Printed inductor capable of raising Q value

Abstract

There is disclosed a printed inductor 1 having a spiral coil formed outside a cavity 2 by providing an insulating substrate 3 with the cavity 2 extending in a direction orthogonal to that of the thickness of the insulating substrate 3, forming a plurality of mutually independent printed wiring lines 4 on both the top and bottom faces of the insulating substrate 3 facing each other through the cavity 2, and sequentially and continuously connecting terminals of the printed wiring lines 4 on both the top and bottom faces to each other through a plurality of through holes 5.

Description

This application claims the benefit of priority to Japanese Patent Application No. 2002-363905 herein incorporated by reference.

BACKGROUND OF THE INVENTION

1. Field of the Invention

The present invention relates to a printed inductor that is three-dimensionally formed on an insulating substrate via through holes.

2. Description of the Related Art

In generally known printed inductors, conductor patterns are formed on the same plane of an insulating substrate in a spiral shape or a meandering (serpentine) shape. However, there are disadvantages with such patterns in that the ratio of the conductor patterns occupying the insulating substrate increases, and it is difficult to effectively form these inductors on the limited region of the insulating substrate. Therefore, technologies have been conventionally proposed wherein a three-dimensional printed inductor is formed on the insulating substrate via through holes and the limited region of the insulating substrate is effectively used. An example thereof is disclosed in Patent document 1.

FIG. 7 is a perspective view of a printed inductor according to a conventional example disclosed in the Patent document 1. As shown in FIG. 7, a plurality of mutually independent printed wiring lines 1 is formed on the top and bottom faces of an insulating substrate 10. Further, both ends of respective printed wiring lines 1, which are formed on the top face, forms connecting terminal portions 11a. These printed wiring lines 1 are disposed parallel to each other in a slant direction, respectively. Further, ends of the respective printed wiring lines 1 on both the top and bottom faces are sequentially and continuously connected to each other through a plurality of through holes 12. As a result, the printed inductor 13 is formed in a spiral coil as the insulating substrate 10 is regarded as the center of axis.

[Patent Document 1]

Japanese Unexamined Patent Application Publication No. 7-272932 (Page 3, FIG. 3)

According to the aforementioned conventional art shown in FIG. 7, it is possible to form the printed inductor having a relatively large inductance value (L value) on a limited occupied area of the insulating substrate. However, since the printed wiring lines and the through holes are formed in a spiral shape as the insulating substrate is regarded as the center of axis, the printed wiring lines on both the top and bottom faces of the insulating substrate may be easily bonded dielectrically to each other through the insulating material which exists in the center of axis of the insulating substrate. As a result, when a resonance circuit such as a low-pass filter is composed of the printed inductor and the capacitor, it is difficult to raise Q value of the resonance circuit.

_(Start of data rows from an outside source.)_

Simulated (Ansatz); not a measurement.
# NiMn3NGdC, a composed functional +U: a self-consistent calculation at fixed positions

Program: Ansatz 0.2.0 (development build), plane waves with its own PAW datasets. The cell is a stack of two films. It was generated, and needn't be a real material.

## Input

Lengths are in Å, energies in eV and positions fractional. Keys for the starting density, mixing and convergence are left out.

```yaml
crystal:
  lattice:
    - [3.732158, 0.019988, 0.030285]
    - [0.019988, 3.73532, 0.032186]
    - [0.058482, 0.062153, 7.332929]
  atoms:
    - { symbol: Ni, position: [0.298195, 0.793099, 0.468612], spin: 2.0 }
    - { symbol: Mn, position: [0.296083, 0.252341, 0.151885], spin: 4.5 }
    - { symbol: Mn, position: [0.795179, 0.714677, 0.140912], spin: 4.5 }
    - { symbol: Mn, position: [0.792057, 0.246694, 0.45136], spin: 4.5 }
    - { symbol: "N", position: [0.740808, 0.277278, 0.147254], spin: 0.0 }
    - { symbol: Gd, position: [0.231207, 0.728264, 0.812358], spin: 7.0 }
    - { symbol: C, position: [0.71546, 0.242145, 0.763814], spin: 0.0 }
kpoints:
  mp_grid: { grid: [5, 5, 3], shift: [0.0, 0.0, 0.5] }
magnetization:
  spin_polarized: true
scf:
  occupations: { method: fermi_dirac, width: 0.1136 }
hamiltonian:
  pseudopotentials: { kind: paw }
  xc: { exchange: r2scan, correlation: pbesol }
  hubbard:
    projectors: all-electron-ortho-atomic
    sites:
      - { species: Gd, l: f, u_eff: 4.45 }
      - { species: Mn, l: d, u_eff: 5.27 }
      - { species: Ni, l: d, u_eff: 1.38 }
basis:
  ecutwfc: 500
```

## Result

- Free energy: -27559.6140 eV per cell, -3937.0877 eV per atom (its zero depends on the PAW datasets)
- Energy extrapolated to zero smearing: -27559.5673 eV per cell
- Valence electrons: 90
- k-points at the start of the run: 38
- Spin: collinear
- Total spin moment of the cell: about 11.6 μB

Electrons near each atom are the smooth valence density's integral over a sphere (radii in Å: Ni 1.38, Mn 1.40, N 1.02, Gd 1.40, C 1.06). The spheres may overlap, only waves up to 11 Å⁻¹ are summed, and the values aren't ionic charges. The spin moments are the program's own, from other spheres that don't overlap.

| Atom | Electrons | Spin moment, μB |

Further, in the aforementioned conventional art, in case of raising the inductance of the printed inductor, technologies have been adopted wherein a magnetic substance film is coated on the surface of the insulating substrate so as to cover the printed wiring lines, or the magnetic substance film is formed in the insulating substrate in a sandwich shape. However, it is not possible to sufficiently secure the thickness of the magnetic substance film although any of the aforementioned technologies is used. As a result, it is difficult to obtain a large inductance value.

SUMMARY OF THE INVENTION

The present invention has been achieved in view of the situations of the conventional art as described above. It is therefore an object of the present invention to provide a printed inductor capable of raising Q value.

In order to achieve the above object, in the printed inductor according to the present invention, a spiral coil is formed outside a cavity by providing an insulating substrate with the cavity extending in a direction orthogonal to that of the thickness of the insulating substrate, forming a plurality of mutually independent printed wiring lines on both the top and bottom faces of the insulating substrate facing each other through the cavity, and sequentially and continuously connecting terminals of the printed wiring lines on both the top and bottom faces to each other through a plurality of through holes.

According to the printed inductor having the above configuration, the spiral coil comprises a plurality of mutually independent printed wiring lines and a plurality of through holes. The spiral coil is formed outside a cavity provided in the insulating substrate. As a result, it is possible to reduce the degree of dielectric bonding among the printed wiring lines formed on both the top and bottom faces of the insulating substrate, thereby raising Q value.

In the above configuration, if the cavity is filled with a magnetic material such as ferrite, it is possible to raise an inductance value, and it is also possible to control the inductance value by selecting magnetic materials or changing the filling amount of a magnetic material.

In addition, in the above configuration, although the magnetic material is attached to the inner wall surface of the cavity, it is possible to raise the inductance value. In this case, a low temperature co-fired ceramic (LTCC) substrate is preferably used as the insulating substrate.

BRIEF DESCRIPTION OF THE DRAWINGS

FIG. 1 is a plan view of a printed inductor according to a first embodiment of the present invention;

FIG. 2 is a back view of the printed inductor according to the first embodiment of the present invention;

FIG. 3 is a cross-sectional view taken along the line III—III of FIG. 1;

FIG. 4 is a perspective view of the printed inductor according to the first embodiment of the present invention;

FIG. 5 is a cross-sectional view of a printed inductor according to a second embodiment of the present invention;

FIG. 6 is a cross-sectional view of a printed inductor according to a third embodiment of the present invention; and

FIG. 7 is a perspective view of a printed inductor according to a conventional example.

DESCRIPTION OF THE PREFERRED EMBODIMENTS

Hereinafter, preferred embodiments of the present invention will be described in detail with reference to the accompanying drawings. FIG. 1 is a plan view of a printed inductor according to a first embodiment of the present invention. FIG. 2 is a back view of the printed inductor according to the first embodiment of the present invention. FIG. 3 is a cross-sectional view taken along the line III—III of FIG. 1. FIG. 4 is a perspective view of the printed inductor according to the first embodiment of the present invention.

As shown in those drawings, the printed inductor 1 according to the first embodiment comprises an insulating substrate 3 having a cavity 2, a plurality of mutually independent printed wiring lines 4 formed on both the top and bottom faces of the insulating substrate 3, respectively, a plurality of through holes 5 for sequentially and continuously connecting terminals of the printed wiring lines 4 on the top and bottom faces to each other. The printed wiring lines 4 and the through hole 5 are formed in a spiral coil as the cavity 2 is regarded as the center of axis.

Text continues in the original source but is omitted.